Bronze casting has been traced back to 1800 B.C. and has been the choice of sculptors over the centuries. Bronze is one of the most enduring mediums for indoor and outdoor sculpture; some ancient Greek sculptures have even been retrieved from the bottom of the ocean almost completely undamaged. Metal casting is a technical and complex process that involves specialized materials, machines, and furnaces. Wanner Sculpture Studio uses traditional lost wax casting methods used by the ancient Greeks to the most modern technology developed by NASA engineers as well as resin bonded sand casting. The studio's art foundry has the capacity to pour 300 pounds of molten bronze in one pour.
The process of making a large-scale bronze statue begins with the commission of a statue. This involves consultations, research, and preliminary sketches in clay. Once the clay sketch, called a maquette, is approved an armature is made and clay is applied to it.
The sculptor models the statue to his satisfaction before presenting to the client for approval.
Upon approval, the statue is ready to be cast. The first stage of the process is to divide the statue into smaller sections by pressing aluminum shims into the clay; this is to make for manageable size molds, foundry patterns, and castings.
After the entire statue is cast in plaster, the mold sections are removed from the statue and the clay is then put back into the clay containers for future use.
The more critically detailed sections of the statue, i.e. head and hands, are cast in wax from the plaster molds to a thickness of 3/16", then wax channels called sprues and vents are added to the wax casting.
The other molds are cast in fiberglass to the same thickness.
Using the traditional solid investment process, the wax patterns are invested in refractory material then put into a burnout kiln where they are fired at 1000° F for two days.
This firing melts the wax pattern out of the mold and burns off any carbon caused by the burning wax.
The molds are then removed from the kiln and molten bronze is poured into the cavity left by the wax pattern.
The fiberglass foundry patterns are used to make resin-bonded sand molds. First wooden forms, called flasks, are built around the fiberglass patterns and the sodium silicate resin is mixed with silica sand and packed over the pattern.
Injecting carbon dioxide gas into the sand cures the resin-bonded sand. Once the sand becomes hard, the mold is turned over and the process is repeated to the backside of the pattern. After the backside of the mold has hardened, the flask is removed.
The mold is separated and the foundry pattern is removed.
Refractory mold wash is applied and burnt off the surface of the mold, then pouring channels, called gates, risers, and vents, are cut into the hardened sand. The mold is put back together without the foundry pattern inside, thus leaving a vacancy for the molten bronze to fill.
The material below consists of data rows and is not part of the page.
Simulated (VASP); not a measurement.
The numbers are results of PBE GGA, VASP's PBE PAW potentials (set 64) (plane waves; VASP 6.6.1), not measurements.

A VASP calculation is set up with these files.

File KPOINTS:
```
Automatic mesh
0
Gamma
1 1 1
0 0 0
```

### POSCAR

Bronze is then melted to 2050° F and poured into the sand mold.
The casting cools for a few minutes then is broken out of the sand mold.
Pouring sprues, vents, and risers are cut off of all of the castings, metal flashings on the edges are ground off and the castings are welded together.
The welds are then ground down and the entire surface of the statue is worked over to disguise the seams. The statue is then cleaned by sand blasting and finally with a wire wheel before a chemical patina is applied to darken the surface.
A wax sealer is applied before the statue is delivered and installed.